Thursday, June 14, 2012

“More people are overweight than undernourished.”

I think that part of the reason for the "obesity epidemic" is that people are BOTH.  Over the last 100 years (and especially the last 40), Americans have been told to eat the most remarkable collection of garbage imaginable; no wonder people don't have a normal appetite anymore.

At the end of the 19th century, it was fashionable to have a little "meat on your bones" and it was considered attractive.  Not absolutely OBESE, like poor William Banting, but plumpness was definitely a good thing.  It made one look healthy.  In his early low-carbohydrate book, "Eat and Reduce," Dr. Victor Lindlahr recalled the showgirls of this era being downright ... big.  He credits the First War and its aftermath for the social conditions which encouraged us all to shed our furbelows and want to slim down; things haven't significantly changed in that department.

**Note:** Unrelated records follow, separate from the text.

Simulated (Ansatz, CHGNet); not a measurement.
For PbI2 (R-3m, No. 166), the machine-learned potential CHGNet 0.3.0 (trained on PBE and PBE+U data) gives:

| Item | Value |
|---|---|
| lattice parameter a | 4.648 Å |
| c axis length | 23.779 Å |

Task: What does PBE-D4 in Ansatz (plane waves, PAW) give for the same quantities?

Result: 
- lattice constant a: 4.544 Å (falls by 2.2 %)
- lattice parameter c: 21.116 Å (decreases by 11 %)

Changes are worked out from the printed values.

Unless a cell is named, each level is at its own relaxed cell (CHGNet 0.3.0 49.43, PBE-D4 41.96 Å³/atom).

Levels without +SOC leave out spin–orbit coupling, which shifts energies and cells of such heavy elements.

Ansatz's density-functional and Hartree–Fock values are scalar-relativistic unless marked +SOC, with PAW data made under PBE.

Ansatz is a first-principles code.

Lindlahr's diet was different from Banting's in that it restricted calories, not just carbohydrate-rich foods.  Still, those foods were REAL; nutrient-dense meats, eggs, lots of vegetables and moderate fruits, and he allowed saccharine in one's tea/coffee if desired.  If he banned butter, at least he didn't encourage margarine.

The second war did more damage, in my opinion.  In Europe there were real food shortages, and the switch from normal choices to make-do's that were actually available is thoroughly understandable.  In America the situation was just plain flakey.  I STILL don't understand the rationing situation; granted, the food-supply was screwed up by the "dustbowl" thing, but i find it hard to believe that it was THAT damaged.  If there was enough food here before, why did it require that much MORE food just because our young men were eating it in a different venue and wearing a uniform?

Whatever the cause (profiteering comes to mind), people were encouraged to consume less meat, eggs, butter and so on, and more "fillers."  There were even drives to collect used cooking fats for the war effort.  All the "Allies" (as well as the Axis, i'm sure) became used to eating crap -- it may have been an unpleasant change, but it was considered patriotic in America and it was unavoidable in Britain.

At any rate, this seems to be when ordinary Americans started eating garbage on a large scale.  Convenience foods began to be popular in the oh-so-modern 1920s, but the advent of television encouraged it beyond anything seen before.  The work of the junk-food-manufacturers and their advertisers has only gotten more sophisticated and insidious since.  People now believe snacking to be a normal and necessary activity ... with a drink constantly at one's elbow all day.

J Stanton has described and explained only too well how eating foods which provide incomplete nutrition promote obesity and weakness; additions from me are unnecessary.  (If you somehow have missed it, go to and look at the left-hand column for links.)  In a nutshell -- it IS VERY possible to be overweight and undernourished.

It's all about eating products instead of FOOD.  No one food is making the whole world fat -- not even fructose -- but the tendency to eat products seems to lead in that direction.


  1. Have you read "Why We Get Fat"? It provides some compelling evidence that people can be undernourished and overweight. Much of the research in this area was from Germany in the 1920s and 1930s, but by the end of WWII, apparently, nobody wanted hear what a German had to say about anything.

  2. no, i'm behind on my reading, and i wasn't sure it would tell me more than GCBC had already, so i didn't bother to acquire it. do you think i should?

    anti-German hysteria got absolutely funny in this country during the first half of the century.... my dog is an "American Eskimo" instead of a "White German Spitz" today, because of it.

  3. I couldn't slog all the way through GCBC, but I've heard others say that WWGF isn't just a condensed version of GCBC. It's definitely worth checking out from the library.